When Le Moyne College's communication professor, Dan Roche started a search for this year's visiting writer -- a two day on campus gig -- he stayed close to home with a repeat of CNY native Steve Featherstone. That's two years in a row. Why? Because Featherstone has a world of writing experience that sprang from these parts.
Featherstone's main lecture was on a writing assignment he had with Harper's Magazine. He wrote from the perspective of an imbedded journalist with the US Army in Afghanistan Human quicksand for the U.S. Army, a crash course in cultural studies, published in Sept. 2007. In addition, he conducted a writing workshop, open to all students, but attended mainly by those studying communications. This centered on making a living as a writer. He professed that it was very possible, even in this economy, to make a living as a writer with one caveat. You may not be doing exactly the kind of writing you initially trained for.
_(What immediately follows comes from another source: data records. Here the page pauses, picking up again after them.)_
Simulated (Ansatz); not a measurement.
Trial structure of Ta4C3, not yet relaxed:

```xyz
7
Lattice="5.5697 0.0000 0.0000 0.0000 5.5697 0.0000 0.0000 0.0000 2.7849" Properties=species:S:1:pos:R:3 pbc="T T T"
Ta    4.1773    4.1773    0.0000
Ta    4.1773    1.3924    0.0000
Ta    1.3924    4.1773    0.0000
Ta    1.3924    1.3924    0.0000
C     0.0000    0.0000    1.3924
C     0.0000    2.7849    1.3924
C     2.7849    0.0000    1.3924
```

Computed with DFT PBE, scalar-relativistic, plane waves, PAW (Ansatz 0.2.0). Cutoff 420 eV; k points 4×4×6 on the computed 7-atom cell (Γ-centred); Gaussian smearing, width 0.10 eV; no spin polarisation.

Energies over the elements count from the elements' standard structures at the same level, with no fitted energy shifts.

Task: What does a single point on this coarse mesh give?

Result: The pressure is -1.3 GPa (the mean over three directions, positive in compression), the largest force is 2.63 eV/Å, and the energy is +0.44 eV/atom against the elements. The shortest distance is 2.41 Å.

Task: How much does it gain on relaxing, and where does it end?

"If you are a good writer and you enjoy it, and you do it well, you will be able to find work," Featherstone said at his workshop in Rielly Hall on the Le Moyne campus.
He noted that even writing press releases could be very satisfying, as he discovered in his first position out of college with Garmon, the then little known GPS producer.
He essentially went in an engaged the engineers and connected these experts with journalists. He himself eventually wrote the guide for using a GPS.
Featherstone makes his home with his wife and former high school sweetheart, Dr. Deborah Mann, (a physician at Upstate) and their two children on Onondaga Hill. He grew up south of Syracuse on Route 11 in Nedrow. He attended Onondaga Central, then Syracuse University as an undergraduate with a dual major of broadcast journalism and history; next he garnered and MFA in fiction writing up on that same hill. So, from fiction training to business writing, he wrote. And says that both have a lot in common with the magazine journalism he now practices.